While accounting as a career has seen—let’s be kind and say a decline in interest—in recent years, sustainability careers have become the cool new kids on the block. The answer to accounting’s popularity decline might be combining the two into a role that gives employees a sense of purpose.
And luckily there’s already a role that exists for which companies are looking to hire—carbon accountants.
Accountants with a purpose. Millennials and Gen Zers are looking for purpose in their workplaces. According to a 2024 Deloitte survey, 90% of surveyed Gen Z and millennials said “having a sense of purpose is important to their overall job satisfaction and well-being.” Carbon accounting might be the way to bring that aspiration into the finance profession.
Instead of tracking dollars and cents, carbon accountants track the emissions and environmental impacts of business operations. But beyond that, according to Ian Thomson, professor of accounting and sustainability at the University of Dundee in Scotland, a carbon accountant’s role is to help businesses align their objectives with protecting the planet from even more harm. It allows them to factor in impacts, costs, and solutions that are excluded when companies only focus on money, he told CFO Brew.

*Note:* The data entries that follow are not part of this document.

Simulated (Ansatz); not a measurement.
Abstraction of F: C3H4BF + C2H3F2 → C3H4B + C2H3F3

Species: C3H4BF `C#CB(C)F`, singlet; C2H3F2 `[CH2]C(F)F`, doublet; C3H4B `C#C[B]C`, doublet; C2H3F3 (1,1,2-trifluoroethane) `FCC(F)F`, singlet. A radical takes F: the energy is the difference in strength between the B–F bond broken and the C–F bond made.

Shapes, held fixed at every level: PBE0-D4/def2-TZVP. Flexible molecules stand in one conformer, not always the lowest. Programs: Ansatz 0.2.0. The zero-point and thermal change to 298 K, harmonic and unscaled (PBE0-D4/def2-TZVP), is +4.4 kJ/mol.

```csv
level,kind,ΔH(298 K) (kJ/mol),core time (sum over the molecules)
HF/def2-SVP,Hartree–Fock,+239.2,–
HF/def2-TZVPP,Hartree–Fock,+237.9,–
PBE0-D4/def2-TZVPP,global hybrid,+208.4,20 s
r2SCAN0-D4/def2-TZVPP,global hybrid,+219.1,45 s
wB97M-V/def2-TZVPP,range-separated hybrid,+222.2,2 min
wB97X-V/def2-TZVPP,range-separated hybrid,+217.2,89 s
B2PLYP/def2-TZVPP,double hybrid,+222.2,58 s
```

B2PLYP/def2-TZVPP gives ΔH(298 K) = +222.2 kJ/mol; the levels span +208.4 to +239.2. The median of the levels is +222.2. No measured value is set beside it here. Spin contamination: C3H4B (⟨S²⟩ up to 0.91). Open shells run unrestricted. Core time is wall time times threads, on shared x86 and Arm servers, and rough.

“Financial accounting almost separates you as a human from other humans and from nature,” Thomson said. “When you start looking at greenhouse gas, you have to look at the connections.”
Thomson said he has “absolutely” seen an increased interest in carbon accounting among his students over the past few years, and credits the uptick with carbon accounting’s inherent purpose.
Businesses with a need. And it’s not just accountants who’ve bought in on the hype of carbon accounting. Companies know they’ll need this new skill set in the future.
Even though the SEC has backed off from climate requirements during the second Trump administration, other stock exchanges and countries have not. Within the next few years, Brazil, China’s Shanghai Stock Exchange, the EU, Hong Kong Exchanges, New Zealand, the UK, the state of California, and more will all require emissions data to be disclosed in order to be listed or do business within its borders. And UK procurement rules now require companies vying for contracts over £5 million to have a 2050 net zero strategy.
“I think there’s a whole lot of these different pressures coming on that are tied to this investment,” Thomson said. “They’re tied to consumer boycotts. They’re tied to business relocation models, as [resources] are no longer there.”
Beyond regulations, financial institutions worry about climate change because of the risk of stranded assets. Thomson pointed to mines, oil wells, and farmland that could vanish as sea levels rise—even airports and entire cities may end up underwater. Lenders don’t want to finance investments that may never yield a return. Carbon accountants can help avoid those bad investments.
Thomson expects sectors like insurance, agriculture, and transportation to be the first movers on hiring and taking advantage of carbon accountants.
“A lot of the problems that people are associating with carbon accounting, things like double counting, accounting has the solution,” Thomson said.
An opportunity. Accounting schools are starting to take notice. Many prestigious schools, even in the US, have added carbon accounting curricula to their offerings, including UC Berkeley, Stanford, and Harvard.
Professional accounting bodies like the ACCA have published guides for carbon accounting and have committed to upskilling the accountant work force. But it’s still a bit of the Wild West out there, Thomson said. Government and industry haven’t coalesced around one carbon accounting method or regulations, and there are many standards from different organizations, including the GHG protocol, the Partnership for Carbon Accounting Financials, and the IPCC, to name just a few.
It’s also early days for carbon accounting software and technology.
“There is a problem with being an early adopter,” Thomson said. “Right now the software is not there. You’ll be helping develop the software. But that’s often costly, takes time. There’s no real infrastructure in place.”
But “if you want to future-proof your career,” he said, there’s no better time to get into carbon accounting.